Microsoft will deliver new technologies for composite applications



October 30, 2007 —  (Page 1 of 3)
Microsoft today took the wraps off a model-driven development initiative called "Oslo" that will be a multiyear, multiproduct effort to develop new technology for customers to build, deploy, design and manage composite applications.

The technical investments from Oslo will be incorporated into the next generation of its application platform. The road map has five key components: BizTalk Server release 6, BizTalk Services release 1, .NET Framework version 4, Microsoft System Center release 5 and Visual Studio release 10—all of these names being provisional.

Burley Kawasaki, director of the connected systems division at Microsoft, explained that although composite applications and service-oriented architectures help breach boundaries across technologies by increasing agility and flexibility, the broader problem, human productivity, is not being addressed. Microsoft, he said, will create application development techniques that address the limitations of current approaches and turn the model into the application.

“Our vision is to make modeling a mainstream part of application development. We will provide the language, repository and tools to bridge disparate models,” Kawasaki said. He discussed what Microsoft views as the two fundamental limitations of current approaches to modeling: first, application models get out of sync with the application itself as it changes down the life cycle; and second, users lack a unified view.

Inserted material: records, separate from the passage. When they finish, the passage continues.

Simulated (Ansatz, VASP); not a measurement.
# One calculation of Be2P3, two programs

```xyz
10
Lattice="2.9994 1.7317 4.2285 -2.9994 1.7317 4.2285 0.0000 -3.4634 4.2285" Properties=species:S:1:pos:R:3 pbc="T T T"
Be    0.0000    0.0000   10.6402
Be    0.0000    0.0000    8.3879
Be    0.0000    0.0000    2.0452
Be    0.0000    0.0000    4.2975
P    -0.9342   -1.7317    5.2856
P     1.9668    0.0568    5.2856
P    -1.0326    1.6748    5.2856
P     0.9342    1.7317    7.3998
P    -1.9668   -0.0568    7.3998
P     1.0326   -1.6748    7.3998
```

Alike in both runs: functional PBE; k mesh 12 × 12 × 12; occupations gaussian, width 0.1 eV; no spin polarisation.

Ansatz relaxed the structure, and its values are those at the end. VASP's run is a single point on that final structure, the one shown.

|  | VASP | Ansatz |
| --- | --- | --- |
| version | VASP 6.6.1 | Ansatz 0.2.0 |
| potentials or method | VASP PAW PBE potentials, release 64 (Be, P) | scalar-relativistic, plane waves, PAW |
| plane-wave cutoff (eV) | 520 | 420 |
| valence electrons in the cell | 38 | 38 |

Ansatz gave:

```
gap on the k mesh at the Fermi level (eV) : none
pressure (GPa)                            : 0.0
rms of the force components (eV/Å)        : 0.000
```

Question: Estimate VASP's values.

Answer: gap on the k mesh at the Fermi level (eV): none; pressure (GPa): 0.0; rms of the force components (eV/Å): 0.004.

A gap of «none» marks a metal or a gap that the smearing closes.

“Everyone sees fragments, only the slice of the model that they think is important to them,” Kawasaki explained. Microsoft System Center release 5 will provide a repository for both business users and developers to collaborate across rolls and view the same version of the mode at the same time.

When asked what role SharePoint might play, Kawasaki noted that it was an important part of the company’s application platform and that Microsoft was determining use scenarios.

Models are written in the developer’s language of choice, and are converted into the .NET intermediary language MSIL (Microsoft Intermediate Language) for interoperability, Kawasaki said. “[Developers] work with what they know.” Microsoft will work with its Microsoft Business Process Alliance partners to integrate models and runtimes into Visual Studio.